Facebook Wants to Use AI to be Your Personal Assistant
Nov 3, 7:01 AM EST
FACEBOOK WANTS TO TAP ROBOT BRAINS TO DO YOUR BIDDING
BY BRANDON BAILEY AP TECHNOLOGY WRITER
SAN FRANCISCO (AP) -- Facebook is studying the ancient
Chinese game of Go for insights as it works on building an artificial brain -
one that it hopes to turn into a virtual personal assistant that can also sort
through a mountain of photos, videos and comments posted by its next billion or
so users.
The social networking company is touting the work of its
artificial intelligence team at an industry conference this week. Among its
accomplishments: the development of software that can analyze a photo and
answer questions about what it shows, or study a picture of toy blocks and
predict whether they will fall over.
Sure, you could pay a human expert to examine a photo and
answer those questions, but mustering an army of such organic brains wouldn't
be cheap. "The beauty of AI systems is that we can get enough scale to
deploy this to everyone on the planet," Mike Schroepfer, Facebook's chief
technology officer, said in a briefing for reporters.
Facebook isn't the only tech company working on these
problems. Google, Apple, Microsoft and IBM are all studying artificial
intelligence, as are several smaller tech firms that are vying to develop more
useful digital services for consumers and businesses. Many are competing to
hire the most talented scientists from universities, according to Mike Tung,
CEO of Diffbot, a Silicon Valley startup that uses artificial intelligence to
scour the Web and extract data that clients can use in their business.

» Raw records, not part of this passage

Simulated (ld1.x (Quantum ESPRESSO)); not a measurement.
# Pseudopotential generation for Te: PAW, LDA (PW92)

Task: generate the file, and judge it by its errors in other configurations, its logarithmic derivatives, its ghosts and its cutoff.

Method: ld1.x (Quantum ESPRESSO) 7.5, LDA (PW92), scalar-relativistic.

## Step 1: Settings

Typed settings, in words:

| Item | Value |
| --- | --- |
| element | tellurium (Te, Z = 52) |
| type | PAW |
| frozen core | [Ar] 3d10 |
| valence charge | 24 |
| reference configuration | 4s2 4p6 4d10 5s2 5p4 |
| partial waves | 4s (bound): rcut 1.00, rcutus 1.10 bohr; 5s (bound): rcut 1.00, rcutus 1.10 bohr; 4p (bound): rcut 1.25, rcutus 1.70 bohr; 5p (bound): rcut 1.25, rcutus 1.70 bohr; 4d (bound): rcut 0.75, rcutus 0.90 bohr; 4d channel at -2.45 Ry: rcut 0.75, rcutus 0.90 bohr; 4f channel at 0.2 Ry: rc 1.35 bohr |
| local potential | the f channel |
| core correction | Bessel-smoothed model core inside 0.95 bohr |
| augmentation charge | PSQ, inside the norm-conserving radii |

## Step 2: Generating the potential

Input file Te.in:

Facebook recently began limited testing of an online
personal assistant, called "M," that uses a combination of human
workers and software to answer questions and carry out tasks like ordering food
or flowers for a friend. Schroepfer said Facebook is using artificial
intelligence software to assist and study those interactions, so it can learn
the best responses and eventually perform tasks that now require human
assistance.
The social network, which boasts 1.5 billion global
users, has also sponsored efforts to build drones and laser networks to help
reach billions more people who currently don't have Internet access. Schroepfer
said Facebook can use artificial intelligence to understand the vast amounts of
information those users will upload and anticipate which messages they will
want to see.
"We need systems that can help us understand the
world and help us filter it better," he added.
Schroepfer plans to describe some of Facebook's work in a
speech at this week's international Web Summit conference in Dublin.
One project combines a new technique for identifying
visual images with the ability to field questions posed in natural language. In
a demonstration video, the program answered spoken questions about a photo of a
baby, describing what the baby was doing and what kind of room he was in.
Another effort uses "predictive learning" to
study images and make informed predictions of what will happen, such as whether
a stack of blocks is stable enough to stand or fall over.
Facebook has also developed a program to play the board
game Go, which is considered a tougher challenge than chess for computers.
Players in Go have thousands of options for arranging stones on the board, and
the best human players appear to recognize visual patterns without trying to
calculate each potential outcome. Schroepfer said Facebook's team is using
visual recognition algorithms rather than just "brute force"
computing to examine every possible move.
It may be years before some of this work finds its way
into Facebook's services, Schroepfer added - but it's definitely on its way.
© 2015 The Associated Press. All rights reserved.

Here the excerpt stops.